I'm trying to read an image into a char array. Here is my try:
ifstream file ("htdocs/image.png", ios::in | ios::binary | ios::ate);
ifstream::pos_type fileSize;
char* fileContents;
if(file.is_open())
{
fileSize = file.tellg();
fileContents = new char[fileSize];
file.seekg(0, ios::beg);
if(!file.read(fileContents, fileSize))
{
cout << "fail to read" << endl;
}
file.close();
cout << "size: " << fileSize << endl;
cout << "sizeof: " << sizeof(fileContents) << endl;
cout << "length: " << strlen(fileContents) << endl;
cout << "random: " << fileContents[55] << endl;
cout << fileContents << endl;
}
And this is the output:
size: 1944
sizeof: 8
length: 8
random: ?
?PNG
Can anyone explain this to me? Is there an end-of-file char at position 8? This example was taken from cplusplus.com
Running Mac OS X and compiling with XCode.
Returns the size of the file. size of your image.png is 1944 bytes.
cout << "size: " << fileSize << endl;
Returns the sizeof(char*), which is 8 on your environment. Note that size of any pointer is always the same on any environment.

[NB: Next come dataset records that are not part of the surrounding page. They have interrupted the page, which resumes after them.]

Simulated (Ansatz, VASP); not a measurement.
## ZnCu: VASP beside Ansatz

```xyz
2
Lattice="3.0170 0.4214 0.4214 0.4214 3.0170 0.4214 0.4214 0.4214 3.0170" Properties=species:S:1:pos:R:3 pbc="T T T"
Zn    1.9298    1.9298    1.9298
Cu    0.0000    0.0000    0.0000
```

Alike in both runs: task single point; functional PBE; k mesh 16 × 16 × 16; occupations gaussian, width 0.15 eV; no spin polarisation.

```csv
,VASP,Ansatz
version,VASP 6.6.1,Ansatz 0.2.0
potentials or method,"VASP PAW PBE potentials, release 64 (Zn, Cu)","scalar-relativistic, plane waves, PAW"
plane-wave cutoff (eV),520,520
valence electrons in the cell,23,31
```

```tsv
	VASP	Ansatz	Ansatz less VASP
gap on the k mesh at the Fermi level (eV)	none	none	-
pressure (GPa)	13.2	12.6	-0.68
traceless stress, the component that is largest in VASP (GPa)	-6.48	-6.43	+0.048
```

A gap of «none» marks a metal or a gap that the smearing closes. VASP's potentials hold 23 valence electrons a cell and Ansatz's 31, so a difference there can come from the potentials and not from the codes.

cout << "sizeof: " << sizeof(fileContents) << endl;
The file you are reading is a binary file so it might contain 0 as a valid data. When you use strlen, it returns the length until a 0 is encountered, which in the case of your file is 8.
cout << "length: " << strlen(fileContents) << endl;
Returns the character at the 56th location (remember array indexing starts from 0) from start of file.
cout << "random: " << fileContents[55] << endl;
A suggestion:
Do remember to deallocate the dynamic memory allocation for fileContents using:
delete[] fileContents;
if you don't, you will end up creating a memory leak.
fileSize - the number of bytes in the file.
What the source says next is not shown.